The Interplay Between Magnetism and Superconductivity in Strongly Correlated Materials

We performed out-of-plane angular dependent magnetoresistivity measurements on La_0.7Ca_0.3MnO₃/YBa₂Cu₃O_7-δ(LCMO/YBCO) trilayer heterostructure. Our results show that the conductance of the LCMO layers of the trilayer increases by two orders of magnitude below the superconducting transition temperature T_c of the trilayer. We found that triplet correlations are induced in LCMO over an effective penetration depth ξ_F resulting in this significant increase in conductance. We estimated the dissipation present in the LCMO layers is ξ_F≅4.7nm at 10 K. We concluded that triplet superconducting pairs are induced in the LCMO layers.

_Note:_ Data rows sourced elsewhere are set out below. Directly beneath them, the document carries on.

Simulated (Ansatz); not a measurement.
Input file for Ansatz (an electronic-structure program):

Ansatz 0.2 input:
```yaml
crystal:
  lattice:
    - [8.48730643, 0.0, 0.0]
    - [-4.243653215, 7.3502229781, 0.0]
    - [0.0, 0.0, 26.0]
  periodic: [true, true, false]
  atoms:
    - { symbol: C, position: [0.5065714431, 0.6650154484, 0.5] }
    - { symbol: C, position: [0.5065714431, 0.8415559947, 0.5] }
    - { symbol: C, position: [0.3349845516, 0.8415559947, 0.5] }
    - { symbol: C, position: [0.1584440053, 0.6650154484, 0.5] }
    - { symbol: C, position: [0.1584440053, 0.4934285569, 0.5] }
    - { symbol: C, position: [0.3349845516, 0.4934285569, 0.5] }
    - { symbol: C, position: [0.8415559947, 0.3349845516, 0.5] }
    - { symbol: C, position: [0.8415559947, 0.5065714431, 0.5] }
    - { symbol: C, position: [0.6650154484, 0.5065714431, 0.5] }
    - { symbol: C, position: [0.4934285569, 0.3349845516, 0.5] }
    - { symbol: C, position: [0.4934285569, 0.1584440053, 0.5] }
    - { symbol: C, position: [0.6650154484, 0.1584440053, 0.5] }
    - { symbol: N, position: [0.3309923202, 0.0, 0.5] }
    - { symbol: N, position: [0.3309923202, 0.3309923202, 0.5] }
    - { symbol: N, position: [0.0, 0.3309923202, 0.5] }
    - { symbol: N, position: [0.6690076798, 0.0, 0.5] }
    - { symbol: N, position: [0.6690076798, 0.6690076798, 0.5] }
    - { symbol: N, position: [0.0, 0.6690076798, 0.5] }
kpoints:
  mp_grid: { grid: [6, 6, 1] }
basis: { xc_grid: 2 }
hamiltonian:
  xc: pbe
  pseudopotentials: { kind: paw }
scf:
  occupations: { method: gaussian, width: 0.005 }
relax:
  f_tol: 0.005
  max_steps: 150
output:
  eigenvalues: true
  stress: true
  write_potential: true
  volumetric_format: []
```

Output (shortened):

In-plane resistance and magnetization measurements were performed on LCMO/YBCO trilayers below the T_c of the YBCO layer. We found two magnetoresistance (MR) peaks. The first MR peak is consistent with the suppression of superconductivity due to the stray fields generated by the domain walls and the second one is most likely the result of the antiparallel orientation of the net magnetic moment of the top and bottom LCMO layers. We concluded that stray field and spin imbalance effects coexist and compete, hence modulate the superconductivity of heterostructures.

We performed in-plane angular dependent resistivity measurements in the non-Fermi liquid regime of CeCoIn₅ single crystals. We found the presence of two different scaling behaviors in the low-field region where resistivity shows a linear temperature dependence, separated by a critical angle related with the anisotropy of CeCoIn₅ . We explained this anomalous angular dependent resistivity in terms of d-wave density waves with Landau quantization of the quasiparticle spectrum.

Current-voltage (I-V) measurements were performed on CeCoIn₅ in the mixed state. We observed that the flux-flow resistivity ρ_ff obtained from I-V measurements is abnormal. Specifically, ρ_ff increases sharply with decreasing magnetic field and temperature. Our result revealed the abnormal insulating core of the vortex line structure. We found that vortex core becomes normal when the system is tuned away from quantum critical point. We concluded that the abnormal insulating core is a result of quantum criticality.